For some PR trades, this is a perfectly adequate. One press release reaches a readership of a million people who in turn repay the client the cost of the press release and then some. The effect on the relationship between the organisation and the readers as well as tertiary publics such as journalists, editors and the process of WOM is ignored. Crude, better than nothing and informing management very little about effect.
Lets see if we can improve on that.
Suppose the PR practitioner was to ask the client:
- "Do you have values?"
- "Does your organisation have values?"
- "Do you invest time explaining, even re-enforcing, your values and the organisation's values to the Board?"
- "Do you and the Board invest time explaining your values and the organisation's values to your shareholders, employees, customers, vendors and other stakeholders?"
- "Do you use your values and the organisation's values to single out your brands among consumers/customers?"
I think that most managers would agree that their values and the values of the organisation are very significant competitive differentiators and that valued have value.
Now, lets make this harder. What if you ask the CEO:
- "What is the Return on Investment from your values and the values of the organisation?"
Now, in PR, we do have the answer.
Not marketers, not accountants, not business gurus.
Although many do recognise values as important even if they are not really sure how to identify values I cite: Charles Handy, Peter Drucker and Henry Mintzberg plus L Chen - 2009; H Donker 2008; M Chong 2010; J Cambra-Fierro & Y Polo-Redondo 2008; NL Trapp 2010 etc. etc).
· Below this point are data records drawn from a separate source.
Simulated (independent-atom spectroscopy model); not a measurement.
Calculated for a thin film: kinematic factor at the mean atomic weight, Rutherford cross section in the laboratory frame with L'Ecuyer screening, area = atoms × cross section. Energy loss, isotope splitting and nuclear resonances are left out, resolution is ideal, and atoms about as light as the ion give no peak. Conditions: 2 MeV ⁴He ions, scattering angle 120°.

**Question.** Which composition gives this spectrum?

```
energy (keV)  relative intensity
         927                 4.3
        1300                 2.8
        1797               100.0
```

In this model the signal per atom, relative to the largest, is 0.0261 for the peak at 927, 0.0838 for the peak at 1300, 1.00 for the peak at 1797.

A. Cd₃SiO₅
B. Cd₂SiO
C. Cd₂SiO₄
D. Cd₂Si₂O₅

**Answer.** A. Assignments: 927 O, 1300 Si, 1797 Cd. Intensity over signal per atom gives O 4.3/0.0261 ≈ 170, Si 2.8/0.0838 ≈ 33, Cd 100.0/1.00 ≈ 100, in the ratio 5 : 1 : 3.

In PR, grounded research (much better research than brand mangers have - and explained in this post), show that, among different segments of the public, there are drivers that build relationships between them and the organisation. They take the values of the organisation and where those values coincide with personal or group values, they find an affinity with the organisation.
An organisation can be described as a nexus of values and, to extent that they chime with the values of people or groups, there is a coincidence of interest.
We also know from a range of research and academic writing that organisations need to be able to understand the affinity between consumers and brand values to be effective and successful.
I cite, for example: JN Kapferer 2008; S Boo, J Busser, 2009; KL Keller & T Apéria 2008; S Srinivasan 2009; N Mizik & R Jacobson 2008; AE Cretu 2007; J Kim & JD Morris 2008 ....
For PR, deeper and more relevant measurement is to be able to identify the Return on organisational Values.
Does the organisation understand the values of its constituents? Does the organisation have values that chime with its constituency and in explications of its values, is it creating, sustaining and enriching positive relationships.
There is significant literature which explores the concept of Return on Values and much of the literature touches on matters like ethics, trust and reputation.
I cite for example: P van Beurden 2011; KS Cameron 2006; DA Waldman & MS de Luque 2006 LL Nash 2010 etc.
With rich, sustainable and supportive relationships, organisations will prosper both in the short and long term.
The return on investment in having clear, relevant, supportive and mutually acceptable values with the organisational constituency is a great deal more than cash out and cash-plus back. Yes, there is cash-plus back today but also cash-plus back tomorrow and with wider audiences. The real ROI will be seen to deliver real shareholder value, lower cost of doing business, a stable workforce with lower recruitment cost, enhanced vendor relationships and a more supportive licence to operate (Keller, Handy, etc etc).
Return on Values seems to be a much more sensible way of measuring PR.